Reflective practice is defined as the capacity to reflect on action so as to engage in a process of continuous learning. John Dewey’s famous quote “we don’t learn from experience. We learn from reflecting on experience” is an important lesson for all adults who care about children. Over the course of any given day we can have hundreds (if not thousands) of experiences with children, but without reflection we might miss important information, cues and details that could help us help them. As a former preschool teacher, my favorite method of reflection was journaling and I tried to regularly take time to write about my days with children. In one journal entry I noted that a student named Alice had been particularly clingy. This little girl was not acting out or being disruptive, so without reflection I could have easily missed this behavor and continued about my busy days with her hovering near my leg. Because of my reflections, I made a point to check in with Alice and her family and learned that their home life had become much more chaotic recently due to the addition of 3 cousins that needed a place to stay. The family reported that these cousins were challenging and that Alice had been “shrinking into her shell” and “wetting the bed again.” If I had not asked I would have never known and I would not have been able to provide Alice with the extra love and care she needed to “bring her back out of her shell.”
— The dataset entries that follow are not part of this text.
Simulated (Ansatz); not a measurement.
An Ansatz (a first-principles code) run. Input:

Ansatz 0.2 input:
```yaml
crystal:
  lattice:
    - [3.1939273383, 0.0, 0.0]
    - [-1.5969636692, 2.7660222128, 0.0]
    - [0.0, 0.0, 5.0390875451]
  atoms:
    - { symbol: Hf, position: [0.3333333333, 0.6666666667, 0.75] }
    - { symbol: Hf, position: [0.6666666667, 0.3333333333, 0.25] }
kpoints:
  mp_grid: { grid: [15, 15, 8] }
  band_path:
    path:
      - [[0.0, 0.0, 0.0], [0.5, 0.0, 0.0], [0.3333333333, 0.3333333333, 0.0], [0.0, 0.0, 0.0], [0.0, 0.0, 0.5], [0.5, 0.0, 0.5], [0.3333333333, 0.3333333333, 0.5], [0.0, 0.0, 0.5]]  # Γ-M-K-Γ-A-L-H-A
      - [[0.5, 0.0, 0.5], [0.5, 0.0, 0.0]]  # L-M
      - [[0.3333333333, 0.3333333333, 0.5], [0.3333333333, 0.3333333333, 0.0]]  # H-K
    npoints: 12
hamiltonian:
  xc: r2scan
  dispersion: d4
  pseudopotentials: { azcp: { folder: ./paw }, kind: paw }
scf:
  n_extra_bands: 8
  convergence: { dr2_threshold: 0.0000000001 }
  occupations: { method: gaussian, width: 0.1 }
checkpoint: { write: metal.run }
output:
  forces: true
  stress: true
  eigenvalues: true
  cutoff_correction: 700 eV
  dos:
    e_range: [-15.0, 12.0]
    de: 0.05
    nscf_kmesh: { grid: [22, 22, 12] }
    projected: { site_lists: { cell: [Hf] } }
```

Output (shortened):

As a mental health professional and adult educator, I spend a lot of time discussing the importance of being reflective. Because I have seen the benefits first hand and continue to do reflective journaling in my own life, I am passionate about this subject. There are many ways to engage in reflection from talking to a colleague, doing mindfulness exercises, or writing in a journal. Journaling is a profound tool and there is no “correct” way to do it! I know that some people reject the idea of writing because they fear it will take too long, or worry that they are a “bad writer”, but the great thing about journaling is that no one has to read it, it doesn’t have to take much time and you do not have to be a good writer to benefit from reflecting in this way. If you are not a seasoned journaler consider a “5 minute flurry.” This is the practice of only writing for 5 minutes. I guarantee that it will be 5 minutes well spent and what bubbles to the surface (or from your pen) will be enlightening.
It is helpful to use journaling prompts to get your started. Here are some prompts to try:
1. Complete a sentence using a sentence stem like:
• My body is telling me…
• I really want to…
• The thing that brings me joy is…
• I feeling happy when…
• I am avoiding…
2. Answer a reflective question like:
• What is the lesson here?
• Have you been here before?
• Are you losing energy to this?
• Are you holding on to something you need to let go of?
• Are you in the present?
• What do you need to do now?
• Who’s in control here?
• What is your responsibility here?
• Are you at peace with this?
4. Make a list. Possible lists include:
• List when and where you have been your happiest
• List the things you loved to do as a kid and you can’t do as well anymore
• List the things you really need to keep you at your best
• List the habits or behaviors of older people you admire
• List the places in nature you’d rather be than where you are right now
List ideas from:
Segalove, Ilene. Velick, Paul, B. (2003) More List Your Self – Listmaking as the way to personal discovery. Andrew McMeel Publishing, Kansas City, MO.
5. Use a picture as inspiration:
• Write about a beautiful painting and how it makes you feel.
• Write about a childhood photo and what memories it creates.
• Write about a picture from a magazine and what comes up for you.
• Write about a funny photo from social media and what it makes you think.
Try one of these journaling prompts and see how it feels for 5 minutes. I hope you will find this method of reflection helpful to both your professional and personal life. Napoleon Hill said, “Reduce your plan to writing. The moment you complete this, you will have definitely given concrete form to the intangible desire.” Good luck making your reflections more concrete.